Question: I want color in my garden this summer, but don’t have much free time. What flower can I plant that is pretty, comes back year after year and is easy to take care of?

Answer: Daylilies are wonderful plants for the beginning or busy gardener because they are relatively maintenance-free. Daylilies are not true lilies (genus Lilum). They belong to the genus Hermerocallis, from the Greek words meaning “day” and “beauty” or “beautiful for a day.” That’s right — each blossom typically lasts no more than a day. However, each plant produces an abundance of buds, so the total blooming time of a well-established clump may be 30 to 40 days.

Debby Finley

Debby Finley

Thanks to plant breeders, daylilies have come a long way from the roadside “ditch lily” and are now often called the “perfect perennial” due to their brilliant colors and ability to thrive in many different climate zones. For optimal growth, daylilies prefer slightly acidic (pH 6 to 6.5), well-drained soil with plenty of organic matter.

Daylilies are tolerant of full sun or light shade but need at least six hours of direct sun for best results. They do not require fertilizer, but optimal growth can be achieved when lightly fertilized with moderate nitrogen and higher rates of phosphorous and potash. Slow-release fertilizers are the best for daylilies. They also make an excellent ground cover on slopes because their roots hold against erosion once established.

Daylilies offer spectacular flowers, are prolific bloomers and are relatively free of pests. Attractive flowers vary in form and color thanks to intensive hybridization. The wide assortment of bloom colors including white, yellow, orange, pink, red and purple are a visual delight outdoors or as cut flowers. There are midget, dwarf, intermediate and tall forms ranging from 1 to 4 feet tall.

The flowers of Hemerocallis citrina are edible and used in Chinese cuisine for hot and sour soup, daylily soup and moo shu pork.

The best time to plant daylilies is during early fall or early spring when soil temperatures are moderate. Planted daylilies should be spaced 18- to 24-inches apart. The plant should set so that the crown is no deeper than 1 inch below the surface of the soil. Although daylilies generally don’t need to be pampered, an adequate supply of water will ensure peak performance, especially the first year after planting.
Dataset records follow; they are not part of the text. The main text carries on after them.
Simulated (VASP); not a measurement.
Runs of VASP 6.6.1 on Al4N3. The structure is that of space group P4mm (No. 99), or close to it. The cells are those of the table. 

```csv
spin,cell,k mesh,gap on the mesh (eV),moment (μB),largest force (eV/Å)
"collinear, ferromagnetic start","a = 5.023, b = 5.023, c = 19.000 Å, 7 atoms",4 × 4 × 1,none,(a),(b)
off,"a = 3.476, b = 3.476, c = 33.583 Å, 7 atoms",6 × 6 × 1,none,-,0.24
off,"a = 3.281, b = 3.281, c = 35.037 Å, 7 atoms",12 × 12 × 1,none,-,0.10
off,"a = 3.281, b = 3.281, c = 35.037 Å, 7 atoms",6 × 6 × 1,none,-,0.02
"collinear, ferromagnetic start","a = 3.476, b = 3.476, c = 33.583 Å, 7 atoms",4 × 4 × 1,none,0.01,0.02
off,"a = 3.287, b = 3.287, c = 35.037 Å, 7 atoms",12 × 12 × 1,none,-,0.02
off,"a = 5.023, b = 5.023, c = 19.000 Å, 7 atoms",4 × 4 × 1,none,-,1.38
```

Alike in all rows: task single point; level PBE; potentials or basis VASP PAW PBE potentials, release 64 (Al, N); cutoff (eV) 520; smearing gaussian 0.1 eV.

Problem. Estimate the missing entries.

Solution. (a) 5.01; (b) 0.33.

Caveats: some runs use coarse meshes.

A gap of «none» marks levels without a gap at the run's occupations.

In early spring, before growth starts, remove the dead leaves from the previous year’s growth and remove dead flowers — called deadheading. Division every three to five years may revitalize flowering in plants that have become too crowded. Aphids are the most serious pest of daylilies and can be controlled with insecticidal soaps or a repeated strong spray of water.

Try planting a mix of early, mid- and late-season bloomers to enjoy all summer long. Depending on the cultivar, daylilies will bloom from May through late September. You can extend the season by planting selections that will re-bloom giving you delightful color with little maintenance and much enjoyment in your garden.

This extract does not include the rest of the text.